We have all heard horror stories about people being caught sharing or downloading music having been fined incredible amounts, but these horror stories might just become reality thanks to a fresh move by the UK government.

The UK government has decided to raise the penalty for sharing music illegally. Currently under the country’s Copyright and Patents Act 1988, you can now be penalised a maximum of two years for illegally sharing music. The government intends to change this so that the maximum sentence can now become 10 years.

According to a report in September 2013 from media watchdog Ofcom, a fifth of content consumed by the UK audience is pirated content. It was reported that 22% of the music  and 35% of films consumed online is pirated.

It is clear that the government is taking copyright infringement quite seriously and Intellectual Property Minister, Baroness Neville-Rolfe, said: “The government takes copyright crime extremely seriously—it hurts businesses, consumers and the wider economy both on and offline.

“Our creative industries are worth more than £7 billion to the UK economy and it’s important to protect them from online criminal enterprises.”

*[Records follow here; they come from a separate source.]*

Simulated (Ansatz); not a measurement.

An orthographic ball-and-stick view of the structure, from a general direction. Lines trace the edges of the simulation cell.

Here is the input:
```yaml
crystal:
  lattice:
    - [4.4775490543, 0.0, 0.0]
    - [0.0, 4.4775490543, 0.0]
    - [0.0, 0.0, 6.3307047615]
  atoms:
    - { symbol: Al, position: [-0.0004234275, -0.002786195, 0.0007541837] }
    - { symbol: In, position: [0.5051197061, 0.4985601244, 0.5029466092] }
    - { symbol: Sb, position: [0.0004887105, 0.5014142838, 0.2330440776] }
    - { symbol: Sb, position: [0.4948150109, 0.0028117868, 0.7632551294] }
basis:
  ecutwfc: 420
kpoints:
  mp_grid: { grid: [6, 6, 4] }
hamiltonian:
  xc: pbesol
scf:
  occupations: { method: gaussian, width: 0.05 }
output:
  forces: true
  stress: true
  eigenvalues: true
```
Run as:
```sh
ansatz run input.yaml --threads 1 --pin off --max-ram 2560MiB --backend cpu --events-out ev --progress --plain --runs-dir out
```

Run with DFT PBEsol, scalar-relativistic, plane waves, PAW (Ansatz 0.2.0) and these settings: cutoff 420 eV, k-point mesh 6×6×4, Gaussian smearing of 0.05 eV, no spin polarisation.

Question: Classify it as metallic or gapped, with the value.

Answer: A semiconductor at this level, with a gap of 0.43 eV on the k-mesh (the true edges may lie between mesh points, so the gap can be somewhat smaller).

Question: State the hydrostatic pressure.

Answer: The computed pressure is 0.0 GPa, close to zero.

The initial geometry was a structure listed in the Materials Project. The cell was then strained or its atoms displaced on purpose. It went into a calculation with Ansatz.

The government introduced a law in October 2014, which made it legal to transfer music into your home library either on an MP3 or other devices. The high court has now overturned this law. This also could mean that technically you are unable to copy a CD you own and make versions for the car and another for at home. You will be able to make back-ups for personal use, but it has always been illegal to make them for friends and family or sell them on.

It has been suggested that increasing the penalties for copyright offences will deter people from downloading or sharing music illegally. The impact of this move will be felt by both businesses and consumers, especially since the country’s creative industries, including film, television and music, are worth 7.1 billion per year to the UK economy and support more than 1.6 million jobs.

“Online or offline, intellectual property theft is a crime,” said Detective Chief Inspector Peter Ratcliffe, Head of the Police Intellectual Property Crime Unit (PIPCU).